This is Part Three and the final installment of a short series about growing up around alcohol.
Last Monday I posted about the three main bars in Cruz Bay in the late 1950's; Smitty's, Mooie's, and the Ellington's bar at Gallows Point. I also promised to tell you about how my sister Erva and I came to play with cigarettes.
Among the white people who lived on St. John, my parents were in the minority who had kids. Getting a baby-sitter rarely happened. Most every one understood, if the Denhams were invited, the girls were going to come along. My parents felt if Erva and I weren't invited, then it probably wasn't a party they wanted to go to. The consequences of this attitude was that Erva and I were around a lot of adults.
So it was, when my parents were invited to a wedding reception at Gallows Point, the girls went along. I was around ten. Just about everyone was there, including Ivan (John) Jadan who, in a former life, had been a Russian tenor with the Bolshoi Theater.
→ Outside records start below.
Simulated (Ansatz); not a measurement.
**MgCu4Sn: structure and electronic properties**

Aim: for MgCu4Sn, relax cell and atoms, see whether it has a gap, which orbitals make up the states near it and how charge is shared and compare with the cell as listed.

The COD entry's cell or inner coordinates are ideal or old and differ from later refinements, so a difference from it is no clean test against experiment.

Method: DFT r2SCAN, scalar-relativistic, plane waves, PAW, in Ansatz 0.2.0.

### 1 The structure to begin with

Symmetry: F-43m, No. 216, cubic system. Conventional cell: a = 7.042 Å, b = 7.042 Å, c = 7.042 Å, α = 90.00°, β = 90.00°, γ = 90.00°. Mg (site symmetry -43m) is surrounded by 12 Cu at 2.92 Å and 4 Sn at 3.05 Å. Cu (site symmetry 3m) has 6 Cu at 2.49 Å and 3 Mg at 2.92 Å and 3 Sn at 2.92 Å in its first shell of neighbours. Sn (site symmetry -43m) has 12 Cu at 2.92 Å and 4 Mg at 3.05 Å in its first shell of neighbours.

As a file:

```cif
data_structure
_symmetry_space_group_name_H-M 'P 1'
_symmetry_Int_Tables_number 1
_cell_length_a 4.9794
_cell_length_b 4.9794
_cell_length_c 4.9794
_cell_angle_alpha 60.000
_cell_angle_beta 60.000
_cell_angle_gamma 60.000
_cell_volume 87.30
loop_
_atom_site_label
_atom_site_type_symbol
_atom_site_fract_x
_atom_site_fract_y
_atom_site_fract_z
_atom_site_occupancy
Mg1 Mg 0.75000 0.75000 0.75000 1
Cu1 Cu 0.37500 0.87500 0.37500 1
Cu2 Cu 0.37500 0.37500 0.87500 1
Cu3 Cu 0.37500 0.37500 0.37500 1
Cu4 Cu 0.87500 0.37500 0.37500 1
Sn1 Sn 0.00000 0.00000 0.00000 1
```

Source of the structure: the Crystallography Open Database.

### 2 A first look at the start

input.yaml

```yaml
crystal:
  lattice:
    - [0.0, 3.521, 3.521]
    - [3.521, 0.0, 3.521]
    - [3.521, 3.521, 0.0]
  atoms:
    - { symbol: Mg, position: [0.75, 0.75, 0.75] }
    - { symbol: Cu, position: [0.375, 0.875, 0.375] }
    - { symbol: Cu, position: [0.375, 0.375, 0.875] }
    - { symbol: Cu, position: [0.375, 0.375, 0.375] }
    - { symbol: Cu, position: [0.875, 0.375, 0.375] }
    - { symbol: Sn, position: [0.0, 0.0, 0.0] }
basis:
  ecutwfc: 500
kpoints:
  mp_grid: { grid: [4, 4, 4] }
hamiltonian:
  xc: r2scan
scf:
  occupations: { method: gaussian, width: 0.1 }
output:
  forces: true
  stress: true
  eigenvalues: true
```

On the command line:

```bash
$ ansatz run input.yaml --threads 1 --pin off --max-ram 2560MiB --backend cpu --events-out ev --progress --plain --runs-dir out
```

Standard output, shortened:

Whenever he showed up at a party he brought his balalaika and sang Russian folk songs.
Well, this time he not only brought his balalaika, he also brought his son, a handsome young man of about 25 or so. Even I, at ten, thought he was good looking.
Because, as usual, Erva and I were the only kids at the party, Ivan's son decided to help keep us entertained, with my parent's permission of course.
He anchored a paper napkin across the top of glass with a rubber band. On top of the napkin he placed a dime. Then he lit a cigarette for each of us. The game was to see how many holes we could burn into the napkin before the dime fell into glass. So there we were, the three of us perched on bar stools at on end of the bar, playing with cigarettes.
It never occurred to either Erva or I to take a puff when it was way more fun to burn holes in the napkin! I can clearly remember having a grand time watching the ashes collect in the bottom of glass, trying not to be one to cause the dime to fall.
Those were innocent times. I can't imagine parents these days allowing their kids to hang out at a bar and play with cigarettes.